Also a bad thing: the coop still needs a CEO... but now all the financial risk falls onto the workers, who are too busy... well, doing actual work... to attend board meetings or take part in power struggles and politicizing... leaving the coop in the hands of a few with very little stake in how it does in the future.
(source: I've seen a coop split from a business, they first got swindled out of ALL their capital by a crooked CEO and friends, because nobody else cared about checking the books... then refinanced by asking all workers to chip in from their savings... and shortly after, went down completely, leaving everyone without their investment, job, or savings)
but now all the financial risk falls onto the workers
Wasn't financial risk on the workers already? It's not shareholders who will be fired first, and it's not workers who will keep their income.
to attend board meetings or take part in power struggles and politicizing...
Not like that don't happen already, except only to tell workers how they don't deserve being paid.
I've seen a coop split from a business, they first got swindled out of ALL their capital by a crooked CEO and friends, because nobody else cared about checking the books... then refinanced by asking all workers to chip in from their savings... and shortly after, went down completely, leaving everyone without their investment, job, or savings
With regular corporations it happens more often.
because nobody else cared about checking the books
Sadly "outside of politics" propaganda was too strong.
Wasn't financial risk on the workers already? It's not shareholders who will be fired first, and it's not workers who will keep their income.
Nope:
Workers risk losing however much they've worked since their last paycheck (pro tip: never work month after month without getting paid)

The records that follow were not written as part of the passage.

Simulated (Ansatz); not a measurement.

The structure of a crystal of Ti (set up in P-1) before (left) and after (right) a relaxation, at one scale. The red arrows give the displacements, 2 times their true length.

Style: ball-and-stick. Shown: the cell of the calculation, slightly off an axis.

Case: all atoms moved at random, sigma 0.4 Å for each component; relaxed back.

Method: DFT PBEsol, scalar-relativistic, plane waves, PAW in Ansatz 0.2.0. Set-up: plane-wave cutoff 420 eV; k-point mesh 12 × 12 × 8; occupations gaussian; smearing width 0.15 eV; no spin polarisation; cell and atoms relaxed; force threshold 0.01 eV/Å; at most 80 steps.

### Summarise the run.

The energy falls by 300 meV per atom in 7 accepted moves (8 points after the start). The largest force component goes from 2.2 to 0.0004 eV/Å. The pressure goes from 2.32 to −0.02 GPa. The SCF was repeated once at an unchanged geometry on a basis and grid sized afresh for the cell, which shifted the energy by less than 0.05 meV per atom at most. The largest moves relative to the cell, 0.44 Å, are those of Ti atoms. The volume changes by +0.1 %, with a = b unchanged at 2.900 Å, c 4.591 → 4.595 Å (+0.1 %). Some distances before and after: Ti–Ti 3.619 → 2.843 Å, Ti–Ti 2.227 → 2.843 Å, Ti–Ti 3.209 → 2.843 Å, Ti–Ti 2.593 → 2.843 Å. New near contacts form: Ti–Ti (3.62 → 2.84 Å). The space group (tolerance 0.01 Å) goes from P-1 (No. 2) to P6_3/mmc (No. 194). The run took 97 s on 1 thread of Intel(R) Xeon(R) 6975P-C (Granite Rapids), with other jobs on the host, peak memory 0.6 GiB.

Shareholders risk loosing ALL their investment when nobody wants to buy the shares (it's a thing, shares go to $0 and you get jack shit)
Coop worker-shareholders... run BOTH risks at once!
Power struggles and politicizing at the board/shareholder level, are not to tell workers how much they'll get paid (the whole board agrees that it's "as little as possible), it's to see who can kick whom harder in the nuts. Shareholders usually have shares in more than a single company at once, so they try to push the company policy towards benefitting their other companies instead of letting others push it to benefit theirs.
As a simple worker, you don't need to worry about that; just work your 8-to-5, make sure to get paid (unionize, go to strike, by all means), then go home.
As a coop worker-shareholder, you need to worry about it all... but most workers are not prepared and don't want anything to do with it, making them end up getting kicked in the nuts the hardest. Often right before losing their jobs.
With regular corporations, board members can focus full time on not getting kicked in the nuts, while trying to kick everyone else in the nuts; they don't have some other 8-to-5 job to distract them.
Sadly "outside of politics" propaganda was too strong.
If only. There was also a "spend all money by year's end so we don't have to pay taxes on dividends" propaganda. Guess who got left without any dividends? That's right, the worker-shareholders. And who got to decide how to spend all that money? The CEO.
Seriously, I'm all for the ideal of having everything be a coop, everyone to be equal and self-employed... but IRL, I've spent years warning people, a couple friendly lawyers kept warning people, even the notaries kept warning them... but there was just no way to get anyone to listen.
Except it's worse than that. GM paid their CEO 22 million in 2021 which broken across the employees would equate to an extra $173-4 USD that year or $2-3 per week.